Foreign emloyers and expacts must deal with Norwegian Compliance obligations and labour law.

Stay in Norway - EEA/EU citizens

EU/EEA citizens who will be working in Norway must register with the police and document their working relation if their stay in Norway will exceed 90 days.

The employee must bring a valid identity card or passport and an employment certificate or employment contract for the registration.

Reporting of the assignment and workers

All contracts and subcontracts awarded to a foreign company, resulting in an activity in Norway or on the Norwegian continental shelf, must be reported to the Tax Administration. The obligation does not apply if the value of the assignment is less than NOK 20 000.

The entity awarding the contract shall fill out a form called RF-1199 to report its own contract with the contractor. The form shall include information about the contracting parties, place of work, contract period, contractual amount, etc. The form must be submitted as soon as possible after the contract has been entered into, and no later than 14 days after the work has commenced.

The foreign contractor is obliged to report the employees that work on the assignment in Norway, using the form RF-1198. An official identification paper which contains the employee’s name, date of birth, gender, picture and nationality should be filed together with the form. Information about the employees must be submitted within 14 days of the employee's first working day on the assignment.

If the contractor has engaged a subcontractor resident abroad, the subcontract should be reported on the form RF-1199.

RF-1199 and RF-1198 may be submitted electronically via the portal for the Assignment and employee register or by post. Failure to comply with the obligation to submit information about the contract or the employees can result in sanctions in the form of enforcement fines, or penalty charges.

The Tax Administration will issue D-numbers and tax deduction cards according to the information given on form RF-1198.

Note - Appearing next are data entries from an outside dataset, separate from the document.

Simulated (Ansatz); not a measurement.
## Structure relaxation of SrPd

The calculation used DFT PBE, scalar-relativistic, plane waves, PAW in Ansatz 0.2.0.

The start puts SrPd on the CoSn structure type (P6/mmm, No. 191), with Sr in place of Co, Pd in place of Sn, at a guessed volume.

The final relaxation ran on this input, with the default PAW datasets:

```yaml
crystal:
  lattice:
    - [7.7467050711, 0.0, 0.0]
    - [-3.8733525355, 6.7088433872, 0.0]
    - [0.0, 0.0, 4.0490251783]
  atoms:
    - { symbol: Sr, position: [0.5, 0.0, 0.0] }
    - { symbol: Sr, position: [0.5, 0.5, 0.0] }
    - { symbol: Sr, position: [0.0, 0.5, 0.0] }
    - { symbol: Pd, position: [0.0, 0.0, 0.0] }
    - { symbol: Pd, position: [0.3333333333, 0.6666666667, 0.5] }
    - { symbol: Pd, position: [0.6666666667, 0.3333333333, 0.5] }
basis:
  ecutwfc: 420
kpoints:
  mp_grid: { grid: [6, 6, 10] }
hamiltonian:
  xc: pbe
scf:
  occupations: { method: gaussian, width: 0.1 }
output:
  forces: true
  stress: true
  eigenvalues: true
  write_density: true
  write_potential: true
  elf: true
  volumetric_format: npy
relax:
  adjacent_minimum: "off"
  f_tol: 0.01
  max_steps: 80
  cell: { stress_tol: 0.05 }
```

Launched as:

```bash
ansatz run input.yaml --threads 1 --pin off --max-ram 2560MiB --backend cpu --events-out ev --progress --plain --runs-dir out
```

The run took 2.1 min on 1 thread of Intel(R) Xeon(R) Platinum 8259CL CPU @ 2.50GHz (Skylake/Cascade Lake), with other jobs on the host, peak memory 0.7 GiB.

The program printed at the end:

Norwegian tax liability for employers

Foreign employees are subject to limited tax liability to Norway for income originating from sources in this country. Salary is currently taxed at rates up to 38,2 % (ex. notional insurance contributions).

If you are become tax resident in Norway, all income and wealth will be taxable here. Under internal law foreign employees that stay in Norway for more than 183 days during a twelve-month period, will become tax resident in Norway. The employee will be deemed tax resident from his first day in Norway. The employee will also become tax resident in Norway if he stays for more than 270 days during a thirty six-month period. He will then be deemed tax resident from 1 January of the year in which the stay exceeds 270 days.

Employees can stay an average of 90 days per year in Norway without becoming tax resident in Norway.

Through tax treaties, Norway may have waived the right to tax income that normally would have been considered taxable in accordance with the rules just mentioned. The general rule in most of the tax treaties, is that salary income can be taxed in the contracting state which the work is performed, cf. NSA Art. 15(1). However, the tax treaties Norway has entered into regularly contain an exception from the general rule for employees with shorter stays in Norway. This exception generally applies if the employee stays in Norway for less than 184 days over a twelve-month period, the employee hasn’t worked at a permanent establishment that the employer has set up in Norway, and the employer aren’t hired out to an enterprise in Norway.

PAYE – the new tax scheme for foreign employees

From 2019, a new and simplified tax scheme called PAYE (Pay As You Earn) has come into effect. PAYE is meant for foreign workers who have time-limited work stays in Norway. Most new foreign workers will fall under this scheme the first year they work in Norway.

In the PAYE scheme, the employees pay 25 % tax on their employment income. The tax rate also includes the obligatory payment to the national insurance contributions currently at 8,2 %. The taxpayer’s employer deducts the tax directly from the workers salary, and the employer’s tax is settled when the salary is received. This also means that the employer cannot claim deductions, and that no tax return has to be submitted.

The new PAYE scheme does not apply for the following employees:

  • employees with other taxable income that are not covered by the PAYE scheme, see “PAYE and other income
  • foreign seafarers and offshore workers
  • workers who have business income or income from letting property in Norway

It is important to note that the PAYE scheme is not obligatory. If the employer does not want to be taxed under the PAYE scheme, he can opt out the scheme. The consequence of opting out the PAYE scheme, is that the general tax rules apply. Whether the PAYE scheme will be advantageous, will, among other things, depend on the amount of deductions available. For certain workers, e.g those who regularly travel back home and therefore meet the terms for commuter deductions, the PAYE scheme might not be the most favorable option available.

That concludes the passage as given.